The healing nature of digital minimalism

Victoria Helmer, Columnist

With so much going on, we can easily feel as if we are trapped in a bottomless pit of apocalyptic news, and this sentiment rings especially true if we compulsively check our devices. Since many facets of our lives have moved online, we are now extra susceptible to spending more time than we’d like to on screens, and doing so leaves some of us feeling overstimulated, anxious and empty.

No one deserves to feel this way. 

As cultural critic Jenny Odell puts it, “It’s just unfortunate that the media through which we interact with other people, and with the news, are actively designed to be addictive and ultimately feel very harmful.” 

Illustration by Anika Vucicevic.

The basic idea is this: we all deserve to feel at least moderately okay — and even good, when possible. When times are grim, it’s normal to feel devastated, but excessively scrolling, while completely understandable, can make us feel worse. And like I said, we all deserve to feel okay. 

In the era of the infinite scroll, it can be easy to lose sight of the optimal function of your free time: rejuvenation.

We often criticize the addictive nature of social media platforms, but oftentimes, what we’re actually critiquing is their potential for emotional damage; for instance, this harm can arise from the lost sense of autonomy or the sense of time misplaced by doing things we don’t genuinely enjoy. 

In life, all we really have is time, anyway. To the extent that your life is valuable, I think that your time and attention are valuable, too.

Tech companies take this in a literal sense, seeing our time and attention as resources to compete for and commodify. Financially incentivized to maximize user time spent, these companies employ teams of engineers who deliberately design with this narrow goal in mind — often without any regard for the user’s wellbeing. Many of us feel an almost magnetic pull to our devices. This is not a coincidence. It is a collective feeling, an engineered desire. This is the attention economy. 

With so many people profiting off using your psychology against you, how can we reclaim our time and attention? In other words, how can we resist the attention economy? 

Jenny Odell, mentioned above, embodies resistance in the spirit of protest and self-care. She balances mindful Twitter use with bird watching and nature bathing, and she even wrote a whole book called How to do Nothing: Resisting the Attention Economy. On top of that, the tech industry can be quite problematic in general, and there’s a lot to defy besides attention-based issues. 
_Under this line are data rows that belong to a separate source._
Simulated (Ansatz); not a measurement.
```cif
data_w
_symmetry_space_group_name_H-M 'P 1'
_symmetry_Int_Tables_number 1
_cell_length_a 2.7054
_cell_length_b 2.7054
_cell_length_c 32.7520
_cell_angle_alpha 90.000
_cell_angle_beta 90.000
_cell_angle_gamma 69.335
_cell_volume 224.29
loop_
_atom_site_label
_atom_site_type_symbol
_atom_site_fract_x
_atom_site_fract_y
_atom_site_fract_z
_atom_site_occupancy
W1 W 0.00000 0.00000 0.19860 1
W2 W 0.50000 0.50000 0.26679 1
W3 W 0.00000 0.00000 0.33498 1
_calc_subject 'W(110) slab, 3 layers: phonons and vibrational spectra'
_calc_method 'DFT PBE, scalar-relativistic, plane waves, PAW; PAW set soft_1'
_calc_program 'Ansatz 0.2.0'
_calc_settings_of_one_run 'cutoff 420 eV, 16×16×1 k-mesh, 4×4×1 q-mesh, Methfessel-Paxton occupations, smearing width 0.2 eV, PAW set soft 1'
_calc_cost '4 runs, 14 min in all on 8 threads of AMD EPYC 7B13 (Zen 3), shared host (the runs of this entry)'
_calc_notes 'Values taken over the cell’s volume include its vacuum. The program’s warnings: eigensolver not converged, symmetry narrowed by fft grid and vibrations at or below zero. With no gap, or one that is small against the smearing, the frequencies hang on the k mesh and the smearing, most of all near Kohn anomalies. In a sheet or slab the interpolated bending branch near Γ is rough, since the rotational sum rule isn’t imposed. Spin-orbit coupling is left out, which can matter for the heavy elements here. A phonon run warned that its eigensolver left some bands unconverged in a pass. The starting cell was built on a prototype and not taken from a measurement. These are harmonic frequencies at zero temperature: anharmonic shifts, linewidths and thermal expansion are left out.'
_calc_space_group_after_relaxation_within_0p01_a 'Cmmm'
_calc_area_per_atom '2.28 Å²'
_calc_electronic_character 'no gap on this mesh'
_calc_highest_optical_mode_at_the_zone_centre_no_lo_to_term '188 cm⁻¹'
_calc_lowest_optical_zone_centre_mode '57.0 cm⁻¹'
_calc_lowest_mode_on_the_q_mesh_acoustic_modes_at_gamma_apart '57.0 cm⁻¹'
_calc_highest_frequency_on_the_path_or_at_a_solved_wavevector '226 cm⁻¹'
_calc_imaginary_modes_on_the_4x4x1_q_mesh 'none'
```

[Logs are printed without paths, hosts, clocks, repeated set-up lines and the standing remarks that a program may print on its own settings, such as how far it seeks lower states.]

Odell practices what some would call digital minimalism, a form of resistance that revolves around tech intentionality. Digital minimalists, as defined by Cal Newport, espouse “A philosophy of technology use in which you focus your online time on a small number of carefully selected and optimized activities that strongly support things you value, and then happily miss out on everything else.” 

This ideology radically reorients the way we view and use our devices; when we engage with them on our own terms, they can even remind us of the deep sense of entertainment we are all worthy of experiencing. 

Digital minimalism, on the surface, helps us mend our relations to devices. But what’s truly so wonderful about it, and too often overlooked, is that customizing our tech lives can ultimately help us heal our relationships with ourselves. Doing so can help us internalize, on an individual level, how we all deserve to feel good.